The Review Is In
Houston Grand Opera's Marriage of Figaro doesn't need tricks: Sensual singingcarries the night
It’s difficult to imagine an opera more popular than Mozart’s gleaming The Marriage of Figaro, and perhaps the only downside to such popularity is a danger of exhaustion. For this reason, many opera companies around the world have sought to re-think the masterpiece for contemporary audiences. Peter Selllars’ version, set in the sumptuous surroundings of New York’s Trump Tower, comes immediately to mind.
Since Houston Grand Opera’s current season has featured shockingly innovative productions, it was surprising to enter the Brown Theater at The Wortham Friday night to see only Carl Friedrich Oberle’s faded 18th-century salon walls. Peeling paint and cracked plaster would certainly be the backdrop for a series of anachronisms, ironic metaphors and other witty displacements, no?
I prepared myself for zeppelins, mobile phones, maybe a few giraffes, all to no avail. You wouldn’t put a pink neon frame around Da Vinci’s Mona Lisa, would you?
Well, that could work, but this wasn’t the night. During the four elegant acts I contemplated my operatic coming-of-age, which was centered in the post-modern aesthetic. Thirty years ago, it was spectacle that drew me to opera, and I am grateful to directors like Sellars and Robert Wilson for opening Pandora’s Box time and again. But there is a danger, sometimes, of forgetting the music itself. In the late 1970s, I remember seeing a production of Verdi’s Otello in which the singers did not even bother to act. They came on stage, sang their parts brilliantly, and then exited. I think, now, that I’m beginning to understand why.

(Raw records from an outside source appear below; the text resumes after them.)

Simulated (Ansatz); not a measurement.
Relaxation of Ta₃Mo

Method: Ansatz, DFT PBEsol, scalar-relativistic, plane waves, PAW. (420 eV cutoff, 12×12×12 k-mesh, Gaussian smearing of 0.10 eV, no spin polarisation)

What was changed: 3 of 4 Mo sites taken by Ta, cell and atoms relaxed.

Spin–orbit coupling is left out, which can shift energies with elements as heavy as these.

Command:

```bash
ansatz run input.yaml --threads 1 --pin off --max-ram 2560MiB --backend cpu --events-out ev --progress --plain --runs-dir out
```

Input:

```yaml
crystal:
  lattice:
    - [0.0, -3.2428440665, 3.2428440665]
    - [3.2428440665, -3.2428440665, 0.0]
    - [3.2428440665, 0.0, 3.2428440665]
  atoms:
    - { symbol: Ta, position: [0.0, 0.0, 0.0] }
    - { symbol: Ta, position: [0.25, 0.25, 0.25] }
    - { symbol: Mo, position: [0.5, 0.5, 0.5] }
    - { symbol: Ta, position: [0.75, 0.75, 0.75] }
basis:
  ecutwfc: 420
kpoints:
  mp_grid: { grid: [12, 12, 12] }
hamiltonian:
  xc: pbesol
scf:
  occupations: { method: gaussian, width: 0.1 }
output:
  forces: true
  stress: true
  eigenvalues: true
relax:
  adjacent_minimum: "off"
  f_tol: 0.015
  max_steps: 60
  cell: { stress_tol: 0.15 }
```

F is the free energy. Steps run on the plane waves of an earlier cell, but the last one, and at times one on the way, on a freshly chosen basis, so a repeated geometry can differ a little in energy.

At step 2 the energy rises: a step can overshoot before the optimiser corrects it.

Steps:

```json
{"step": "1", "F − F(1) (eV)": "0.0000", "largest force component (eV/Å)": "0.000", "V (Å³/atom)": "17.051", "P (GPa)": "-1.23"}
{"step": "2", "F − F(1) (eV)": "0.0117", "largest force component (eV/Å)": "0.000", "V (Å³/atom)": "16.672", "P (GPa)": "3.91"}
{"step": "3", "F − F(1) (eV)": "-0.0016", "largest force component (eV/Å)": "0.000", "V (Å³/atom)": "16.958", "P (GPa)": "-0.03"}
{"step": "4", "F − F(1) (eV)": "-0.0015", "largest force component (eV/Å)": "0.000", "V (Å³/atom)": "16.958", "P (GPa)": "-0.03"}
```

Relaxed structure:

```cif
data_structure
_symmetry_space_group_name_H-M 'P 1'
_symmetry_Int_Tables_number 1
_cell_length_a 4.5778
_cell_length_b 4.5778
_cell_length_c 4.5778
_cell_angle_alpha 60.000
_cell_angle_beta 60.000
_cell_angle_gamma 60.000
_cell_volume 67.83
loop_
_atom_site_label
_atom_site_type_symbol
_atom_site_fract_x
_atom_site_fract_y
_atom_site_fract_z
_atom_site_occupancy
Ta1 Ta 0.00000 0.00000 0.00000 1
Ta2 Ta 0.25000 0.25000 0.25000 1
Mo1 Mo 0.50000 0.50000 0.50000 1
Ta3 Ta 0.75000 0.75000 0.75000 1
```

HGO’s Figaro may be straightforward, but it is hardly sedate. It just doesn’t need a bag of tricks. The focus here is on the score, and on sublime yet understated ensemble singing. Sensual appeal is achieved as well through Michael James Clark’s vivid lighting design as the action progresses from morning to night. It’s just one “day of madness,’ as both the opera’s subtitle and Clark’s lighting plot remind us.
And what a paradox that a day of madness should unfold almost entirely in major keys! If there is a reason that an opera filled with seduction, revenge, deception and sexual aggression should still appear as a glass half-full, it’s possibly due to the sonorities. The whole of Figaro makes us laugh, even if the narrative is often deeply disturbing. “Susanna isn’t really going to have to sleep with that creepy old Count, is she?” is what you wonder while you’re nonetheless chuckling.
There is an evident youthful vigor here, starting with James Gaffigan’s consistently inspired conducting. From the first notes of the beloved overture, however, it was evident that he wasn’t trying to make the orchestra romantic or heavy handed. He allowed us to hear each line in Mozart’s score as if it were a perfectly polished piece of silver in a well-organized place setting. Special mention should be made as well of Bethany Self, who delivered an exacting Fortepiano accompaniment to carry the many recitativo sections along.
Adriana Kučerová, in her HGO debut, is a thrilling Susanna, the chambermaid at the heart of the action. She commands a warm, glowing voice that prevails in many arias and ensembles, really a miracle of sophistication and finesse.
She is well-cast with Patrick Carfizzi (HGO fans will remember his stunning performance as Swallow in Peter Grimes), a Figaro who is simultaneously animated and confident. There has to be sex appeal in this part, and Carfizzi most certainly possesses it.
Ellie Dehn, also making her HGO debut, brought a kind of Hollywood glamour to Countess Almaviva, and Luca Pisaroni (another HGO debut) gives a definitive, vastly funny interpretation of Count Almaviva. Susanne Mentzer, several weeks after her delightful performance in Ravel’s l’heure espagnole with the Houston Symphony, offered an interpretation of Marcellina that was equal parts Kathy Griffin and Imogene Coca, in other words, simultaneously modern and classic.
Those who remember Michael Sumuel as the sexy cop in Dead Man Walking will love his boisterously comic performance here as the drunken Antonio, a brief, but challenging part, well-interpreted by this talented young singer.
It was an off-night for Marie Lenormand. Her Cherubino seemed to shrink away from this stellar cast like the new kid at school, and it’s hard to imagine why. When Kučerová egged her on to sing the celebrated “Voi, che sapete” to the Countess, I thought Lenormand might emerge from her shell, but she did not.
As Figaro proceeds, the ensemble passages grow from intimate duets and trios to rousing septets and octets, and mostly this Cherubino stayed safely in the background.